Kelley and Rand Paul (Twitter/Rand Paul)

Kelley and Rand Paul (Twitter/Rand Paul)

The U.S. Supreme Court last summer vastly expanded the rights of government workers to not be union members against their will and now Sen. Rand Paul, R-Ky., is proposing a bill to ensure other workers have the same choice.

Last summer’s decision was a major blow to organized labor and also undermined support for Democratic political candidates by freeing government workers from mandatory “fees” when they opt out of union membership.

The senator’s bill, S. 525, would do much the same for other workers.

His “National Right to Work Act” would, according to Mark Mix of the National Right to Work Committee, end “Big Labor’s” federally authorized power to force workers to pay union dues or fees to keep their jobs.
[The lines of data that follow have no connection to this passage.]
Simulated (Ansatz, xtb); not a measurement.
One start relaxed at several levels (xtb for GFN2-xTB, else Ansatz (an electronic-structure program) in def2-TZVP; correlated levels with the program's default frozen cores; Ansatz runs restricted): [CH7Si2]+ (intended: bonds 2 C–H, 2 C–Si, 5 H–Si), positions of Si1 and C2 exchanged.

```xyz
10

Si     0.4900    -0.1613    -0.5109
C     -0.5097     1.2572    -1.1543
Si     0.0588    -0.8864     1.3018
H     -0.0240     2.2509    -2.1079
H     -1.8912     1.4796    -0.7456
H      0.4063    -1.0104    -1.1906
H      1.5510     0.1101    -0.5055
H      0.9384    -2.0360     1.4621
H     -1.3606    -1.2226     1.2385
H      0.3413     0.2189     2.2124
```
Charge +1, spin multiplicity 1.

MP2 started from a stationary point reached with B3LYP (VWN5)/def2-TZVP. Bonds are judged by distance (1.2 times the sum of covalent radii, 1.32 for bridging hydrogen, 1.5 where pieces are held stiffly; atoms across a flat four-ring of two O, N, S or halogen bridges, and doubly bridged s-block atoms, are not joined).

“We’re extremely pleased that Senator Paul has once again introduced the National Right to Work Act, intensifying a growing debate about Big Labor’s coercive power to keep American workers in chains. This legislation would enshrine the common-sense principle – already enforced in more than half of U.S. states – that no worker should be compelled to join or pay dues to a union just to get or keep a job,” Mix said.

“In an age of legislative overreach, this is one of the shortest bills ever introduced. The National Right to Work Act does not add a single word to federal law, instead simply removing existing language in the National Labor Relations Act and Railway Labor Act that gives union officials the power to extract dues from nonunion workers as a condition of employment.”

Twenty-seven states already have such laws, made possible through the Taft-Hartley Act. But at the federal level, the National Labor Relations Act and the Railway Labor Act still give unions the right to demand payments from workers.

The railway act even blocks right-to-work laws from protecting workers in the railroad and airline industry. Thousands of workers can be fired for refusing to pay union dues or fees despite working in a right to work state, supporters of the change said.

The new plan simply removes the forced-dues provisions from the law, restoring workers’ rights to not be a union member.

The support for the idea has been growing, and most recently it had 159 co-sponsors in the 115th Congress. The new plan already has a long list of supporters.

In the last few years, another five states have adopted such freedoms for workers.

Indiana was one.

“We knew Indiana’s neighbors would fear being left behind in their attempts to attract new jobs, because companies and entrepreneurs prefer to create jobs in Right to Work states, where their well-treated employees would be less likely to be targeted by Big Labor, because workers there cannot be compelled to fund union officials’ activities,” Mix said.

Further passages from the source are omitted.